Mr. Murashov, 46, is gone from Zaporizhzhia now, having been expelled from Russian occupied territory in October. In the months since, the situation at the plant has only grown more precarious, according to Ukrainian officials and international observers.
On March 9, it was plunged into a blackout for the sixth time since the occupation, forcing nuclear engineers to rely on hulking diesel generators to keep critical cooling equipment running.
Rafael Mariano Grossi, the director general of the United Nations’ International Atomic Energy Agency, has raised repeated alarms about the mounting dangers and plans to visit the facility this week. On Monday, he met with President Volodymyr Zelensky of Ukraine to discuss the problem.
Only around 4,600 of the plant’s 11,000 employees are still working, Petro Kotin, the head of Energoatom, Ukraine’s state nuclear power company, said in an interview. Employees at the facility have been given a deadline of April 1 to sign contracts with Rosatom, a state-owned Russian nuclear conglomerate. About 2,600 have signed the contract and the rest are still refusing, Mr. Kotin said.
The current problems are not a surprise to Mr. Murashov, who recounted his experience over several hours of conversation recently, providing a harrowing account of how Europe’s largest nuclear power plant had descended into such turmoil.
His account could not be independently verified, but it aligns with testimony from other workers who have since fled and those still there who have been interviewed by The New York Times and other news organizations over the past year.
Mr. Murashov said the Russians set up special areas in the nearby satellite town where employees were interrogated, bullied and beaten.
“There were two places called ‘the pits,’” Mr. Murashov said. “One was the police department in the town. Another was inside the local military unit.”
Mr. Murashov added: “I saw one of the employees who went to the pit, and he was all yellow because of the bruises he had been given. So I knew what could happen.”
Workers were sometimes taken from their homes, he said, and other times stopped at checkpoints as they entered the plant and taken away. They were routinely checked for pro-Ukrainian content.

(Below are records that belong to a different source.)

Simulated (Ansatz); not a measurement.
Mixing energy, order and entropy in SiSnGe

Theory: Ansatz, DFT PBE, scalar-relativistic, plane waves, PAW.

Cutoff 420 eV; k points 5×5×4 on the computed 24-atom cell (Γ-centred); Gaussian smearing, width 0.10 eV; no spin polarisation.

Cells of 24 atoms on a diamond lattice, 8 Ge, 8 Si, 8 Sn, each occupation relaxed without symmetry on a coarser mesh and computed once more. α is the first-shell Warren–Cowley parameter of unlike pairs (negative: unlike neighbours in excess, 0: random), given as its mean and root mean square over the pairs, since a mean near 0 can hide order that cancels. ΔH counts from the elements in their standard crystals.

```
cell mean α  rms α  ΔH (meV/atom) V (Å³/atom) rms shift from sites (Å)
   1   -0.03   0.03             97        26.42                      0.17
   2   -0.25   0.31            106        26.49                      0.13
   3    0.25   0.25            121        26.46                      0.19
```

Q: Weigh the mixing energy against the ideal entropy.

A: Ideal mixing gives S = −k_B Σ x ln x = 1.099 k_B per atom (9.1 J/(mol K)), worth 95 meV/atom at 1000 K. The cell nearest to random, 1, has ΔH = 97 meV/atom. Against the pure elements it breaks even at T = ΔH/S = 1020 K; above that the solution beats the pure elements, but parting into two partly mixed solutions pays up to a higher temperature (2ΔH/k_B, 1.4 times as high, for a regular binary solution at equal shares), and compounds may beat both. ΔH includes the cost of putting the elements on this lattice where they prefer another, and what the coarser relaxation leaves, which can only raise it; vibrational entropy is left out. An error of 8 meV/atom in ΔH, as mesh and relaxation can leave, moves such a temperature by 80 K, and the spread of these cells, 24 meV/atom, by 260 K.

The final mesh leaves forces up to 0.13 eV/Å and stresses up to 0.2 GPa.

At first, he and other employees said, the Russians were searching for people who manned barricades trying to prevent Russian soldiers from entering the town. Later, he said, they seemed intent on getting employees to sign contracts with Rosatom.
Until about a month ago, the plant was under Russian military occupation but the engineers still reported to Kyiv for technical instructions. That has ended, Mr. Kotin said.
It also now virtually impossible for the workers who remain to escape, Ukrainian officials said, since the road to Ukrainian-controlled territory is closed. By the time Mr. Murashov left the plant this past fall, most of the workers’ families had fled.
Many of the employees who remained viewed it as their duty keep the plant running safely, while others have been more actively collaborating with the Russians, Ukrainian officials said. Mr. Kotin said a special panel has been set up to examine each case individually.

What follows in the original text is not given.